4.1. Cluster queues, resources and limits

Cluster queues

A cluster queue is a resource that can handle and execute user jobs. Depending on the job's demands, the job will be executed on a given queue or another. Every queue has its own limits, behavior and default values. Currently, Snow cluster has six different queues shown on the following table:

Queue name Allowed use Comment
short.q Batch processing Intended for short time, low-cpu jobs, that must be processed and dispatched fast. 
default.q Batch processing Intended for long time, high cpu, high memory demanding jobs in amd processors.
intel.q Batch processing Intended for long time, high cpu, high memory demanding jobs in intel processors.
cuda.q Batch processing Intended for solve computationally and data-intensive problems using multicore processors GPUs.
inter.q Interactive sessions Intended to manage interactive sessions on cluster nodes. Limited resources.
all.q Batch and interactive For testing and administration purposes only.

All queues are defined with some common parameters. Unless specified otherwise, these parameters are inherited by all the jobs that run on these queues. This imposes limits, for example, on time or consumed resources for the jobs that run inside a given queue. Let's see, for example, the configuration of the queue short.q:

ijimenez@login:~$ qconf -sq short.q
qname                 short.q
hostlist              @allhosts
seq_no                1
load_thresholds       np_load_avg=1.75
suspend_thresholds    NONE
nsuspend              1
suspend_interval      00:05:00
priority              0
min_cpu_interval      00:05:00
processors            UNDEFINED
qtype                 BATCH
ckpt_list             NONE
pe_list               make smp ompi matlab
rerun                 FALSE
slots                 1,[@abudhabi=64]
tmpdir                /scratch
shell                 /bin/bash
prolog                NONE
epilog                NONE
shell_start_mode      posix_compliant
[ ... ]
terminate_method      NONE
notify                00:00:60
[ ... ]
initial_state         default
s_rt                  01:55:00
h_rt                  02:00:00
s_cpu                 127:50:00
h_cpu                 128:00:00
s_fsize               INFINITY
h_fsize               INFINITY
s_data                INFINITY
h_data                INFINITY
s_stack               INFINITY
h_stack               INFINITY
s_core                INFINITY
h_core                INFINITY
s_rss                 INFINITY
h_rss                 INFINITY
s_vmem                INFINITY
h_vmem                INFINITY
ijimenez@login:~$ 

The parameters s_rt, h_rt, s_cpu and h_cpu force all the jobs submitted to this queue to have the corresponding limits.

Cluster limits

When a given user registers a job on the scheduler, limits are applied. If the job's requeriments are higher than the available resources, the job will wait on the queue until the resources get free. But if the job's requeriments are higher than the limits, the job cannot be registered. The limits are setup at three different levels: user, research group and queue.
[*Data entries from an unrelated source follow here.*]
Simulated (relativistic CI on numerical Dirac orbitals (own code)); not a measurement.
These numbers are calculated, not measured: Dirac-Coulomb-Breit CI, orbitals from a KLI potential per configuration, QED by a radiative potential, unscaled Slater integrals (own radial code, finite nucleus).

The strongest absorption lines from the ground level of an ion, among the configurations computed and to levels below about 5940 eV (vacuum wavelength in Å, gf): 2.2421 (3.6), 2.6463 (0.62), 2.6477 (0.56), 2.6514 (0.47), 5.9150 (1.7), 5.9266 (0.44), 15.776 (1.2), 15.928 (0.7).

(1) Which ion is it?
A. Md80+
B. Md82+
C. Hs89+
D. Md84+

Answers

Cluster limits are defined as resource quotas, and are explained in the next tables:

Table 1. short.q limits

Item     Limit  Comment
Queue type Batch processing No user interactive usage allowed
Wall time 2 hours Every job can run for two hours in the cluster, no matter how many CPUs it’s going to use
CPU time 128 hours Every job can use a total time of 128 hours. That is, we allow a job to be on the system for 2 hours using all queue resources: 2 hours * 64 cores = 128 hours of calculation
Maximum user alllocatable slots   32 cores A single user can allocate up to 64 slots per job, so maximum parallelism allowed in this queue is 32
Maximum research group allocatable slots 256 Researchers on the same research group can allocate up to 256 processors on this queue

Table 2. default.q limits

Item Limit  Comment
Queue type             Batch processing     No user interactive usage allowed
Wall time Not set No time limit is set
CPU time Not set No time limit is set
Maximum user alllocatable slots   320 cores A single user can allocate up to 320 slots per job, so maximum parallelism allowed in this queue is 320
Maximum research group allocatable slots 576 cores  Researchers on the same research group can allocate up to 576 processors on this queue

Table 3. interactive.q limits

Item Limit Comment
Queue type             Interactive    User interaction managed by the scheduler
Wall time 4 hours Every user can have up to 4 hours of interactive session in the node
CPU time  64 hours Every user can have up to 64 CPU hours of interactive session in the node
Minimum slots available 16 cores In case of heavy cluster usage, al least 16 processors are always reserved for this queue.
Maximum user allocatable slots 4 cores A single user can allocate up to 4 processors on a single interactive session
Maximum research group allocatable slots  8 Researchers on the same research group can allocate up to 8 processors on this queue   


This behavior is modeled as a resource as shown below:

{
   name         maxslots
   description  "Max slots per user"
   enabled      TRUE
   limit        users {*} queues short.q to slots=32
   limit        projects {*} queues short.q to slots=256
   limit        users {*} queues default.q to slots=256
   limit        projects {*} queues default.q to slots=576
   limit        queues !inter.q to slots=688
}